[<prev] [next>] [<thread-prev] [thread-next>] [day] [month] [year] [list]
Message-ID: <1280838043.1923.587.camel@laptop>
Date: Tue, 03 Aug 2010 14:20:43 +0200
From: Peter Zijlstra <peterz@...radead.org>
To: "Zhang, Yanmin" <yanmin_zhang@...ux.intel.com>
Cc: Ingo Molnar <mingo@...e.hu>, LKML <linux-kernel@...r.kernel.org>,
Stephane Eranian <eranian@...gle.com>
Subject: Re: perf failed with kernel 2.6.35-rc
On Tue, 2010-07-13 at 16:14 +0800, Zhang, Yanmin wrote:
> If I comment out the workaround in function intel_pmu_nhm_enable_all,
> perf could work.
>
> A quick glance shows:
> wrmsrl(MSR_CORE_PERF_GLOBAL_CTRL, 0x3);
> should be:
> wrmsrl(MSR_CORE_PERF_GLOBAL_CTRL, 0x7);
Correct, I've got a patch for that laying around,.. posted it several
times in the struct pmu rework series.
> I triggered sysrq to dump PMU registers and found the last bit of
> global status register is 1. I added a status reset operation like below patch:
>
> --- linux-2.6.35-rc5/arch/x86/kernel/cpu/perf_event_intel.c 2010-07-14 09:38:11.000000000 +0800
> +++ linux-2.6.35-rc5_fork/arch/x86/kernel/cpu/perf_event_intel.c 2010-07-14 14:41:42.000000000 +0800
> @@ -505,8 +505,13 @@ static void intel_pmu_nhm_enable_all(int
> wrmsrl(MSR_ARCH_PERFMON_EVENTSEL0 + 1, 0x4300B1);
> wrmsrl(MSR_ARCH_PERFMON_EVENTSEL0 + 2, 0x4300B5);
>
> - wrmsrl(MSR_CORE_PERF_GLOBAL_CTRL, 0x3);
> + wrmsrl(MSR_CORE_PERF_GLOBAL_CTRL, 0x7);
> wrmsrl(MSR_CORE_PERF_GLOBAL_CTRL, 0x0);
> + /*
> + * Reset the last 3 bits of global status register in case
> + * previous enabling causes overflows.
> + */
> + wrmsrl(MSR_CORE_PERF_GLOBAL_OVF_CTRL, 0x7);
Like Stephane already pointed out (and the comment above this function
mentions), these counters should be non-counting, and thus should not
cause an overflow (and this function gets called with GLOBAL_CTRL
cleared, so it shouldn't be counting to begin with).

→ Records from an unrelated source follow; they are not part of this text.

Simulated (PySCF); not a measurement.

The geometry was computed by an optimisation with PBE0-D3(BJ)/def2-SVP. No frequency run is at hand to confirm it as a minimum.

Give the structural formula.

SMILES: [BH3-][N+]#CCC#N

The Nehalem-EX errata BA72 seems to agree (assuming Xeon-7500 is indeed
the EX, Intel really should do something about this naming madness)
http://www.intel.com/Assets/en_US/PDF/specupdate/323344.pdf
[ Also see the trace outout below, PERFCTR[12] stay 0 ]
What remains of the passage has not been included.